PostgreSQL CREATE INDEX

Speed up your queries by teaching PostgreSQL where to look.

What is an Index?

Imagine you're in a library with millions of books, and you need to find every book written by Stephen King. Without any system, you'd have to walk through every single aisle, checking every single book. That could take days.

But libraries have a card catalog (or these days, a computer system) that lets you look up "Stephen King" and instantly see exactly which shelves contain his books. You go straight there. Done in seconds.

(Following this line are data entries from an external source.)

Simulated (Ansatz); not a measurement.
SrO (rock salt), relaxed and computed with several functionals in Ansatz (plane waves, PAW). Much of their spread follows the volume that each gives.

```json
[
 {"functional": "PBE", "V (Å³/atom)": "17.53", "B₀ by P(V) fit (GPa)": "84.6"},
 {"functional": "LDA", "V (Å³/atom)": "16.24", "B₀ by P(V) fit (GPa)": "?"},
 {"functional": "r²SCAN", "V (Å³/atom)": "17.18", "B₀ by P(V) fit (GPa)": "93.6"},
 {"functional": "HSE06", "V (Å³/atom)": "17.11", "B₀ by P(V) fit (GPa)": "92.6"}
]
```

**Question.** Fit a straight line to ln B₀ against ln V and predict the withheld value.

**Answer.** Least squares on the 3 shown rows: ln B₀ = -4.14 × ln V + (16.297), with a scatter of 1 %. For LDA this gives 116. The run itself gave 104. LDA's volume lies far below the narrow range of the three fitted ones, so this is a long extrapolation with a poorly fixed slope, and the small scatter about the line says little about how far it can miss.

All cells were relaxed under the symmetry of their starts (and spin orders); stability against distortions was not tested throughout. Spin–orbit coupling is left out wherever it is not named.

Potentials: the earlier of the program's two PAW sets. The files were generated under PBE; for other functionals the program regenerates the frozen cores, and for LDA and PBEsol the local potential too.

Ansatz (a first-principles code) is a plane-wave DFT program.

A database index works the same way. Without an index, PostgreSQL performs a "sequential scan"—it reads every single row in the table to find matches. With an index, it jumps directly to the matching rows.

Basic Syntax

Creating an index in PostgreSQL is straightforward:

SQL
CREATE INDEX index_name ON table_name (column_name);

For example, if you have a users table and frequently search by email:

SQL
CREATE INDEX idx_users_email ON users (email);

Now queries like this become much faster:

SQL
SELECT * FROM users WHERE email = 'alice@example.com';

Index Types

PostgreSQL offers several index types, each optimized for different use cases:

B-tree (Default)

The workhorse of indexes. Great for equality and range queries. This is what you get if you don't specify a type.

SQL
-- These are equivalent
CREATE INDEX idx_users_created ON users (created_at);
CREATE INDEX idx_users_created ON users USING btree (created_at);

-- B-tree handles all these queries well:
SELECT * FROM users WHERE created_at = '2024-01-15';
SELECT * FROM users WHERE created_at > '2024-01-01';
SELECT * FROM users WHERE created_at BETWEEN '2024-01-01' AND '2024-12-31';
SELECT * FROM users ORDER BY created_at DESC LIMIT 10;

Hash

Optimized for simple equality comparisons. Slightly faster than B-tree for = operations, but can't handle ranges.

SQL
CREATE INDEX idx_sessions_token ON sessions USING hash (token);

-- Good for:
SELECT * FROM sessions WHERE token = 'abc123xyz';

-- Won't help with:
SELECT * FROM sessions WHERE token > 'abc';  -- Range query

GIN (Generalized Inverted Index)

Perfect for columns containing multiple values—arrays, JSONB, and full-text search.

SQL
-- For JSONB columns
CREATE INDEX idx_products_metadata ON products USING gin (metadata);

-- Now you can efficiently query:
SELECT * FROM products WHERE metadata @> '{"color": "red"}';

-- For array columns
CREATE INDEX idx_posts_tags ON posts USING gin (tags);

-- Query posts with specific tags:
SELECT * FROM posts WHERE tags @> ARRAY['postgresql', 'tutorial'];

GiST (Generalized Search Tree)

Used for geometric data, ranges, and full-text search. Essential for PostGIS spatial queries.

SQL
-- For geometric/spatial data
CREATE INDEX idx_locations_coords ON locations USING gist (coordinates);

-- For range types
CREATE INDEX idx_events_duration ON events USING gist (time_range);

-- Query overlapping time ranges:
SELECT * FROM events
WHERE time_range && '[2024-01-01, 2024-01-31]'::daterange;

Common Patterns

Unique Index

Enforces uniqueness while also providing fast lookups:

SQL
CREATE UNIQUE INDEX idx_users_email_unique ON users (email);

-- This will fail if duplicate emails exist:
-- ERROR: could not create unique index "idx_users_email_unique"
-- DETAIL: Key (email)=(duplicate@example.com) is duplicated.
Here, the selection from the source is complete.